Sunday, 1 January 2017

New Years day.

It's raining, it's cold, it's windy and there is a thick fog.

Last night I watched the film Shallow Grave - first time since it came out - in 1994.

It always amazes me just how good my visual memory is, I thought at the time that it was a remarkable film and a visual treat, but every tiny detail seems to have embedded itself somewhere in my head. Obviously, the main actors look much older now - and there isn't a single person in the film who hasn't gone on to become a major star (even the pale faced boy working in the Travel Agent is Tony Curran - who is quite a big star himself now but shall be ever immortal for this one role). I remember reading at the time that they tried very hard to make the apartment where most of the action takes place into a character in the film - and I think they succeeded.

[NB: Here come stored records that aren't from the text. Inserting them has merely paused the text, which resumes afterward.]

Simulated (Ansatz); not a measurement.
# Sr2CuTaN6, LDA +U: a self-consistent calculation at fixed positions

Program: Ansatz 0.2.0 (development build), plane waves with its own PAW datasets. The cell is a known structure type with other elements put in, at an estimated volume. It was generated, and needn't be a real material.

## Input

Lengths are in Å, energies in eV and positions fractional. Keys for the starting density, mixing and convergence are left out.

It was remarkable because it was full of striking, angry, vivid colours (all of which are now desperately fashionable) but at the time, in a world of rag-rolling and mushroom and biscuit sponged dado rails - it was quite shocking. The appartment, a huge mansion flat in Edinburgh - is beautiful beyond belief and exactly where I have always waned to live - I can still recall seeing it and thinking to myself - 'that's where I'm going to end up, eventually - in a home just like that'. There are a number of well placed bits and pieces of very good contemporary art scattered around the flat in the background - including a number of paintings by the Scottish artist Stephen Conroy - another favourite, and the script, plotting and characterisation is still as brilliant, savage and disturbing now as it was then. It could quite easily make an exceptional stage production.

What struck me now - that I couldn't possibly have understood at the time, was that it was also an observation on the people of the times. How selfish, greedy, gloating and stupid the 90's were. It was all about money, power, possession and winning, just taking what you wanted, regardless of the consequences for anyone else. They were what we now fatuously refer to as 'Thatcher's Children'. I remember that the girl who gave me a lift to the cinema (a really lovely girl called Ingrid who had a Swedish Mother and was an excellent social worker) was in a relationship with a staggeringly wealthy hedge fund manager at the time - he was a complete cock) and I was seeing someone who worked as a political lobbyist for Ian Greer Associates, the company that collapsed after it was investigated for very dubious actions in the lead up to the Blair government - it was a short relationship, because despite presenting himself as a hard working Labour party member - he was probably the most corrupt person imaginable. Every at that time seemed obsessed with wining and money - and I'm afraid we're reaping the rewards of that one now.

If you get the chance to watch it again - do. I know quite a few people in film and have a very different eye now - so I can look at detail, technique and the astonishing craft that went into that film in a very different way, it's full of discovery. At one point - you are in a scene set in Christopher Ecclestone's office, all the other chartered accountants are wearing sleeveless pullovers, the focus pulls through a row of 5 young men and you see in astonishing detail that each one is wearing the exact same quite beautiful hand knitted sweater, just in different colours, it's just an aside but a wonderful detail. One thing I've always questioned. I could never decide (and I still can't)  if Ewan McGregor was actually dead in the final scene and talking/laughing to camera seen only by the audience - it makes sense, but I'm still not sure. It still has the very best 'payoff' shot in any film I have ever seen - I honestly didn't know what was going to be in that suitcase at the end - I didn't see that one coming, which is probably the point of the whole film. At every stage there were a thousand things they could have done differently, and still won - but their greed and stupidity drove them down to hell.

I also watched 'Sean Of The Dead' to cheer myself up and it really reminded of living in London in my 20's, and feeling free and without anything holding my back or any responsibilities (not including the whole 'end of the world' subplot etc )

One thing I didn't mention over Christmas (yeah, I know I've posted a lot - I needed to clear my mind a bit) was that I had a quite substantial outbreak of Psoriasis on Christmas eve, all over my face, head and neck - it's now gone, but I had to shave my head and beard to deal with it, something I hate doing. Partly because now that my face has 'calmed down' I have quite a substantial and noticeable droop to one side of my mouth where most of the repair work was done - which never closes properly now and having a beard helps. Another reason to stay at home over Christmas. It's OK now - and thanks to eating properly, staying quiet, not drinking and refusing to be stressed out too much for 10 days - I actually look pretty good.

Here I am doing my 'Singing detective' act - frankly - shaving all my hair off is worse than the psoriasis. Those are my 'at home' glasses - the ones I wear for work are a lot less heavy. I clearly wasn't very happy when that photograph was taken. The paint is peeling off the bathroom wall behind me because next door refuse to repair the flashing on their roof.